/DirectRandomTargetProjection

PyTorch-based code for training fully-connected and convolutional networks using backpropagation (BP), feedback alignment (FA), direct feedback alignment (DFA), and direct random target projection (DRTP).

Primary LanguagePythonApache License 2.0Apache-2.0

Direct Random Target Projection (DRTP) - PyTorch-based implementation

Copyright (C) 2019, Université catholique de Louvain (UCLouvain), Belgium.

The source code is free: you can redistribute it and/or modify it under the terms of the Apache v2.0 license.

The software and materials distributed under this license are provided in the hope that it will be useful on an 'as is' basis, without warranties or conditions of any kind, either expressed or implied; without even the implied warranty of merchantability or fitness for a particular purpose. See the Apache v2.0 license for more details.

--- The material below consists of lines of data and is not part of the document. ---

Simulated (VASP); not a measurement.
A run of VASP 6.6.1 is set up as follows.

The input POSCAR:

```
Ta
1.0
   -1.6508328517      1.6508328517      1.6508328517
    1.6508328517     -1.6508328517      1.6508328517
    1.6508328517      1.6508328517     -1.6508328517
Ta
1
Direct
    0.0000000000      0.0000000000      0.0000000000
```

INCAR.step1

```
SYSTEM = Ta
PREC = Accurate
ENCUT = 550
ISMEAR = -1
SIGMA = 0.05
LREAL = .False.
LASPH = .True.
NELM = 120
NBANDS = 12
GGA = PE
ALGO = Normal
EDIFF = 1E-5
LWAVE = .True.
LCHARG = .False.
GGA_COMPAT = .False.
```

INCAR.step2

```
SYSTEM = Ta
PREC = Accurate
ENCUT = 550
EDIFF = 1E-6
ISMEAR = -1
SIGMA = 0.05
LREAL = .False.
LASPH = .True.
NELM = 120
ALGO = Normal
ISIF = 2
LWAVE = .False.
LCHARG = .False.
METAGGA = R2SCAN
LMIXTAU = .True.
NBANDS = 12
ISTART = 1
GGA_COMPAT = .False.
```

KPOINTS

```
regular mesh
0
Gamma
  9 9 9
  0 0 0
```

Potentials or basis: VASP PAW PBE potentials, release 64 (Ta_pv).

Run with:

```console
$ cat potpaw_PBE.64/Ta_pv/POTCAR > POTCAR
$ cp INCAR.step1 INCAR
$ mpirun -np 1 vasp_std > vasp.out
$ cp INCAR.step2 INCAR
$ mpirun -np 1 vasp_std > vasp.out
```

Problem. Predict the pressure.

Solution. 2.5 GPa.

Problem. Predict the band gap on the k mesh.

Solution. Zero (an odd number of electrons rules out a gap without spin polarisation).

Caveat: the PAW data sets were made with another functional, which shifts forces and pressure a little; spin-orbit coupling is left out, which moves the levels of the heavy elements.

You should have received a copy of the Apache v2.0 license along with the source code files (see LICENSE file). If not, see https://www.apache.org/licenses/LICENSE-2.0.

Topologies
Fig. 1 - (a) Backpropagation of error algorithm (BP). (b) Feedback alignment (FA) [Lillicrap et al., Nat. Comms., 2016]. (c) Direct feedback alignment (DFA) [Nokland, NIPS, 2016]. (d) Proposed direct random target projection (DRTP) algorithm.

The provided source files contain the PyTorch-based code for training fully-connected and convolutional networks using the following algorithms, as summarized in Fig. 1:

  • the backpropagation of error algorithm (BP),
  • feedback alignment (FA) [Lillicrap et al., Nat. Comms., 2016],
  • direct feedback alignment (DFA) [Nokland, NIPS, 2016],
  • the proposed direct random target projection (DRTP) algorithm, which solves both the weight transport and the update locking problems.

In order to reproduce our experiments in the associated paper (see below), the error-sign-based variant of DFA (sDFA) and shallow learning are also available.

In case you decide to use the source code for academic or commercial use, we would appreciate if you let us know; feedback is welcome. Upon usage of the source code, please cite the associated paper (available here):

C. Frenkel, M. Lefebvre and D. Bol, "Learning without feedback: Fixed Random Learning Signals Allow for Feedforward Training of Deep Neural Networks," Frontiers in Neuroscience, vol. 15, no. 629892, 2021. doi: 10.3389/fnins.2021.629892

Instructions on how to use the code are available in the main.py source file.